Thursday, April 1, 2010
Review: 61 HOURS by Lee Child
Reviewed by Craig Sisterson
For more than a decade, millions of readers worldwide have been delighted that Lee Child lost his British TV job in the mid 1990s. Child had worked in a backroom broadcast role on some all-time great British television dramas like Brideshead Revisited, Prime Suspect, and Cracker. But when downsizing finished his first career, he shifted to the United States, and began writing thrillers starring transient loner Jack Reacher (who'd similarly been 'let go' from his career in the Army). More than a dozen internationally bestselling novels (almost 20 million copies sold) later, it seems that for Child and his legions of fans worldwide, the dark cloud of his (and Reacher's) redundancy has definitely had a very big silver lining.
In 61 HOURS, the fourteenth annual instalment in the Reacher series, the maverick ex-military policeman finds himself marooned in a snow-swept South Dakota small town, after the senior citizen tour bus he hitched a ride on ends up skidding into a ditch. But Bolton is no ordinary rural backwater: the population (and police force) has quickly swelled after a federal prison opened nearby; drug-running bikers have set up a squatter camp by a mysterious stone building out on the prairie; there are rumours a hitman is on his way to the town to eliminate a key witness under police protection; and fate has dumped Reacher smack in the middle of it all.

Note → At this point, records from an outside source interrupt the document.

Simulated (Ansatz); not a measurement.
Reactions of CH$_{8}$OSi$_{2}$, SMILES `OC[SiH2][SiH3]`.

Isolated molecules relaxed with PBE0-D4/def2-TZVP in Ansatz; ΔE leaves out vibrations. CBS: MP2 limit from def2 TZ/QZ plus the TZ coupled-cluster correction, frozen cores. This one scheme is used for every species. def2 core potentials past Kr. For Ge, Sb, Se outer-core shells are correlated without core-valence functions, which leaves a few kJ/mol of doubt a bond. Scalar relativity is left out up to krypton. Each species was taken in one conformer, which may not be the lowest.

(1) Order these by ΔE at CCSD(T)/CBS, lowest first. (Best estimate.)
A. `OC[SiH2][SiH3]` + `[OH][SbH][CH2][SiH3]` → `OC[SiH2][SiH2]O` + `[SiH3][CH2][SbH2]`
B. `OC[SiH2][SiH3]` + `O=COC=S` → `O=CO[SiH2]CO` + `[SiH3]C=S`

With the over-stretched and under-trained police on the lookout for an out-of-town hired gun arriving with murder in mind, Reacher's unexpected entrance provokes plenty of suspicion at first. Especially given his demeanour and physical prowess - which quickly come to the fore during a night-time confrontation between his police escort and some hardnosed bikers. But once they realise he's not there to kill the witness, some of the police find themselves (cautiously) turning to Reacher for help. Hemmed in by a freezing snowstorm, coupled with his sense of duty and honour kicking in through the arctic cold, Reacher finds himself sticking around, and trying to protect the elderly witness and uncover what is really going on in Bolton.
After some 'big' terrorism-themed plots in his past few Reacher books, Child has in a way stripped things back in 61 HOURS, both with the storyline and Reacher himself; and it works very well. While still having his impressive capabilities when it comes controlled violence, Reacher also seems more human and fallible in this instalment. Even though it's told in third person (Child alternates between first and third person storytelling throughout the series), if anything we learn even more about Reacher and his past in this book than many of its first person predecessors.
Although Reacher is in some ways the epitome of the all-action hero, the strong-but-silent type, Child also imbues the ex-MP with compassion and some complexity – and even more so in 61 HOURS, where Reacher even has some (minor) doubts about himself, his skills, and his life, exacerbated by the freezing climate. Some readers who love Reacher most as an all-action superhero may therefore not enjoy this book as much, but overall I think what Child has done here works very, very well. And I wouldn't overstate things – it's not like Reacher has turned into the overtly self-aware, flawed, and doubting detectives of Scandinavian fiction and much of modern crime writing – he is still the Jack Reacher that millions of readers have come to know and love; the modern day cowboy, knight errant or ronin warrior, traipsing from town to town, looking to help out where he can, before moving on. Unencumbered by a job, a house, or any baggage (physical or emotional).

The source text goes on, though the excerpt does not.